Lepcis Magna, which began as a small port city on Libya's Mediterranean coast, became a magnificent Roman city in the third century A.D. under the rule of Emperor Septimus Severus. Before Roman rule, Lepcis was a trading post for Carthaginian merchants. After the fall of Carthage, Lepcis grew some in size and power, becoming an important center of trans-Saharan trade with the Roman Empire.
It was here that future Emperor Septimus Severus was born in A.D. 146. Septimus rose to power through civil war and coup. After a line of battles and murders that lasted many months, Septimus marched on Rome, with the support of the prataeorian guard in A.D. 193, seizing the crown for himself. This warrior-king reduced the power of the Roman Senate, encoroprated more people from outside the city of Rome into the government, and kept barbarian tribes in line through military force and diplomacy.

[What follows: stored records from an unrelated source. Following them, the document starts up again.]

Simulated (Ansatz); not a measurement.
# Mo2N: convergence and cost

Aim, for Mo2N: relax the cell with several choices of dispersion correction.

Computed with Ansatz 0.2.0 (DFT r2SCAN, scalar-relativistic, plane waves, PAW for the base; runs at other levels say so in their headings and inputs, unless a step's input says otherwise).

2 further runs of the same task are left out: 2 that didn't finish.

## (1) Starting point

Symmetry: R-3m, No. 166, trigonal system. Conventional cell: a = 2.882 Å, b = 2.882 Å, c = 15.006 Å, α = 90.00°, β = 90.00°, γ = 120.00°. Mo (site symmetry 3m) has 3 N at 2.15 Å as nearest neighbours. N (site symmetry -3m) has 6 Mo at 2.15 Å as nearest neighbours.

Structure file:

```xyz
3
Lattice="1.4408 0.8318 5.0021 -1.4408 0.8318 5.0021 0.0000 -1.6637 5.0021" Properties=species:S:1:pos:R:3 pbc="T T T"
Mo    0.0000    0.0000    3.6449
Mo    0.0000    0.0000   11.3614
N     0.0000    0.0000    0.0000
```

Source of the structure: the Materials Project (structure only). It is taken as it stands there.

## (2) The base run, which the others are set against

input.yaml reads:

In c. A.D. 196, Septimus began a reconstruction of Lepcis that would not be completed for twenty years, in A.D. 216, five years after his own death. The project entailed the construction of a new forum, amphitheater, basillica, and temple, dedicated to his family. The magnificent art and architecture at Lepcis was meant to display the majesty and power of Severus dynasty. The city also depicted harmonious relationships within the family as a type of propaganda. It became apparent that these were false after Septimus's death. On February 4, A.D. 211, Septimus Severus died at York, under the stress of fighting the Caledonian tribes.
It was not until the turn of the 20th Century that Lepcis was rediscovered. Lepcis was saved from probable destruction in 1943 when British archaeologists Major John Ward-Perkins and Mortimer Wheeler saved the city from becoming a RAF radar post. Ever since the 1930's, archaeologists and art historians have been studying and attempting to reconstruct this once-great city.